What Are Production Costs?
Production costs refer to all of the direct and indirect costs businesses face from manufacturing a product or providing a service. Production costs can include a variety of expenses, such as labor, raw materials, consumable manufacturing supplies, and general overhead.
- Production costs refer to the costs a company incurs from manufacturing a product or providing a service that generates revenue for the company.
- Production costs can include a variety of expenses, such as labor, raw materials, consumable manufacturing supplies, and general overhead.
- Total product costs can be determined by adding together the total direct materials and labor costs as well as the total manufacturing overhead costs.
Understanding Production Costs
Production costs, which are also known as product costs, are incurred by a business when it manufactures a product or provides a service. These costs include a variety of expenses. For example, manufacturers have production costs related to the raw materials and labor needed to create the product. Service industries incur production costs related to the labor required to implement the service and any costs of materials involved in delivering the service.
Taxes levied by the government or royalties owed by natural resource-extraction companies are also treated as production costs. Once a product is finished, the company records the product's value as an asset in its financial statements until the product is sold. Recording a finished product as an asset serves to fulfill the company's reporting requirements and inform shareholders.

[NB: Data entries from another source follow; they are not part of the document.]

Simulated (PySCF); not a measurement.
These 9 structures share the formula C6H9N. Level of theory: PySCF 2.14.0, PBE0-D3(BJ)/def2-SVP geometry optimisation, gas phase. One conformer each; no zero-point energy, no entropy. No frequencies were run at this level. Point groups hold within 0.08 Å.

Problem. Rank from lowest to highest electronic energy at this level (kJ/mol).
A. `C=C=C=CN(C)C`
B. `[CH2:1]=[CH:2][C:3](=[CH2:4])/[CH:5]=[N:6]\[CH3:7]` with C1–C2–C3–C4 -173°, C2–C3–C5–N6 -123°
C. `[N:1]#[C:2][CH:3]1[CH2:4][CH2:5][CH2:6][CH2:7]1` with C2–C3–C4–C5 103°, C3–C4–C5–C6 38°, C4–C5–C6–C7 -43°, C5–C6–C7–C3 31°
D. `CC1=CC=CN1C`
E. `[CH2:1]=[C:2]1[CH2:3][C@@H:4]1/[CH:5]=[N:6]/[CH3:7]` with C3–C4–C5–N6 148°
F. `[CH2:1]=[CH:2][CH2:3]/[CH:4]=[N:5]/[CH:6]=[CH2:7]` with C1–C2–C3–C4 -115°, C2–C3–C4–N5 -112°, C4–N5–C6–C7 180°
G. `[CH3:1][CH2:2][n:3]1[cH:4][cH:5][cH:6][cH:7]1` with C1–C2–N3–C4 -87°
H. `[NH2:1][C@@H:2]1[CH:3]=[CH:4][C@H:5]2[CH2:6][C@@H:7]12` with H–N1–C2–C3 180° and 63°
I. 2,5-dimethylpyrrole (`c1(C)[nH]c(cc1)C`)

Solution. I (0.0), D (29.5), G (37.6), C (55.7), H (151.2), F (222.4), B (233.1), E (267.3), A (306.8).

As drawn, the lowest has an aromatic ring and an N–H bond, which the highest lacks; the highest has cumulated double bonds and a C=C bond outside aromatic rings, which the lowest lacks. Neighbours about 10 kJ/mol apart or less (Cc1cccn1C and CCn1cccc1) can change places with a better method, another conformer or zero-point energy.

To qualify as a production cost, an expense must be directly connected to generating revenue for the company.
Total product costs can be determined by adding together the total direct materials and labor costs as well as the total manufacturing overhead costs. Data like the cost of production per unit can help a business set an appropriate sales price for the finished item.
To arrive at the cost of production per unit, production costs are divided by the number of units manufactured in the period covered by those costs. To break even, the sales price must cover the cost per unit. Prices that are greater than the cost per unit result in profits, whereas prices that are less than the cost per unit result in losses.
Types of Production Costs
Production incurs both fixed costs and variable costs. For example, fixed costs for manufacturing an automobile would include equipment as well as workers' salaries. As the rate of production increases, fixed costs remain steady.
Variable costs increase or decrease as production volume changes. Utility expenses are a prime example of a variable cost, as more energy is generally needed as production scales up.
The marginal cost of production refers to the total cost to produce one additional unit. In economic theory, a firm will continue to expand the production of a good until its marginal cost of production is equal to its marginal product (marginal revenue). This, in turn, will tend to equal its selling price.
There may be options available to producers if the cost of production exceeds a product's sale price. The first thing they may consider doing is lowering their production costs. If this isn't feasible, they may need to reconsider their pricing structure and marketing strategy to determine if they can justify a price increase or if they can market the product to a new demographic. If neither of these options works, producers may have to suspend their operations or shut down permanently.
Here's a hypothetical example to show how this works using the price of oil. Let's say oil prices dropped to $45 a barrel. If production costs varied between $20 and $50 per barrel, then a cash negative situation would occur for producers with steep production costs. These companies could choose to stop production until sale prices returned to profitable levels.
How Are Production Costs Determined?
For an expense to qualify as a production cost it must be directly connected to generating revenue for the company. Manufacturers carry production costs related to the raw materials and labor needed to create their products. Service industries carry production costs related to the labor required to implement and deliver their service. Royalties owed by natural resource-extraction companies also are treated as production costs, as are taxes levied by the government.
How Are Production Costs Calculated?
Production incurs both direct costs and indirect costs. Direct costs for manufacturing an automobile, for example, would be materials like plastic and metal, as well as workers' salaries. Indirect costs would include overhead such as rent and utility expenses. Total product costs can be determined by adding together the total direct materials and labor costs as well as the total manufacturing overhead costs. To determine the product cost per unit of product, divide this sum by the number of units manufactured in the period covered by those costs.
How Does Production Costs Differ From Manufacturing Costs?
Production cost refers to all of the expenses associated with a company conducting its business while manufacturing cost represents only the expenses necessary to make the product. Whereas production costs include both direct and indirect costs of operating a business, manufacturing costs reflect only direct costs.